This project contains code for automatically generating descriptions of neurons in Llama-3.1-8B-Instruct.
The process is broken down into 3 steps:
- Generating Exemplars
- Generating Descriptions
- Scoring Descriptions
See Scaling Automatic Neuron Description for more details on each of the steps.
Follow the instructions in the Installation section of the README in the root of the repo. Then install and activate the expgen
environment by running
luce install expgen
luce activate expgen
This will cd to the expgen project folder project/expgen
, which is where all scripts should be executed from (e.g. the commands in Step 1 and Step 2).
notebooks/demo.ipynb
contains step-by-step instructions to generate descriptions for a single neuron in Llama-3.1-8B -Instruct.
To run the notebook, follow the instructions here:
luce nb register expgen
luce nb start --port <port>
You can get the notebook server URL from the readout of the command above. Make sure to select the proper kernel in the notebook interface.
If you would like to generate descriptions at a larger scale, follow the steps below.
Generating exemplars for all neurons take aroud 64 hours using 2 A100 GPUs.

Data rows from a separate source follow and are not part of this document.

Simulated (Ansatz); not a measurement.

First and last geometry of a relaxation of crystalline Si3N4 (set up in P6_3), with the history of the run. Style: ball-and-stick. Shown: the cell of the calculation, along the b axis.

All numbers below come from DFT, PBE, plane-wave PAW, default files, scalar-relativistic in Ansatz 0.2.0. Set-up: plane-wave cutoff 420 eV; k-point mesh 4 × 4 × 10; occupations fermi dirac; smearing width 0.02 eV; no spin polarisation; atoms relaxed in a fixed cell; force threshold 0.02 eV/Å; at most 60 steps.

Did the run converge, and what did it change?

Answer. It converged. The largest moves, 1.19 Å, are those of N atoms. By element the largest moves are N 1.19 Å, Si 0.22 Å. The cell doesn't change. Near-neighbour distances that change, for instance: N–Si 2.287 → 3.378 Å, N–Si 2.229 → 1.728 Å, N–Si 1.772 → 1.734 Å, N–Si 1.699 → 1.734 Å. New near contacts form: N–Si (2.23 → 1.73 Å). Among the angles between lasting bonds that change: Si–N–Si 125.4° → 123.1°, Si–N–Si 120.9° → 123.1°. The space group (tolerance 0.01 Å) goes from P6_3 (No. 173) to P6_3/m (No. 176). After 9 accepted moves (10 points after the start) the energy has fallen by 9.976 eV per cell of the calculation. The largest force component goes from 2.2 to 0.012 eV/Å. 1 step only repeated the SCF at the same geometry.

We uploaded our exemplars to s3, which can be downloaded with the following command after installing AWS CLI
aws s3 sync s3://transluce-public/exemplars .
The total size is 427GB.
To generate your own exemplars from scratch, use scripts/compute_exemplars.py
. An example command for computing exemplars for all neurons in layer 0 using the train dataset split is
CUDA_VISIBLE_DEVICES=0,1 python -m scripts.compute_exemplars --data_dir <data_dir> --hf_datasets fineweb lmsys --num_seqs 1_000_000 --seq_len 95 --k 100 --batch_size 512 --sampling_ratios 0.5 0.5 --layer_indices 0 --split train
This requires at least 2 GPUs.
To generate and score descriptions for many neurons, use scripts/generate_and_score_explanation.py
. An example command is
CUDA_VISIBLE_DEVICES=0,1 python scripts/generate_and_score_explanation.py --config_path <path_to_config> --neurons_file <path_to_file>
An example config file is configs/distilled_llama.yaml
.
- How can I extend this to describe neurons in a different model?
Currently, the code requires the subject model (the model being explained) and the simulator model (used for scoring descriptions) to share the same tokenizer. So as long as this condition is satisfied (we are planning to release code for finetuning the simulator soon), the pipeline can be applied to other models.
The logic for doing simulation using a fine-tuned simulator is in the FinetunedSimulator
class in activations.simulation_utils
.
- Can I describe things other than neurons? e.g. SAE features?
In terms of generating exemplars, one can add to get_activations_computing_func in activations.activations_computation
to compute activations features other than MLP neurons.
The rest of the pipeline relies on indexing features by their layer and neuron_idx, so if this indexing is generalized, it's possible to describe other types of features.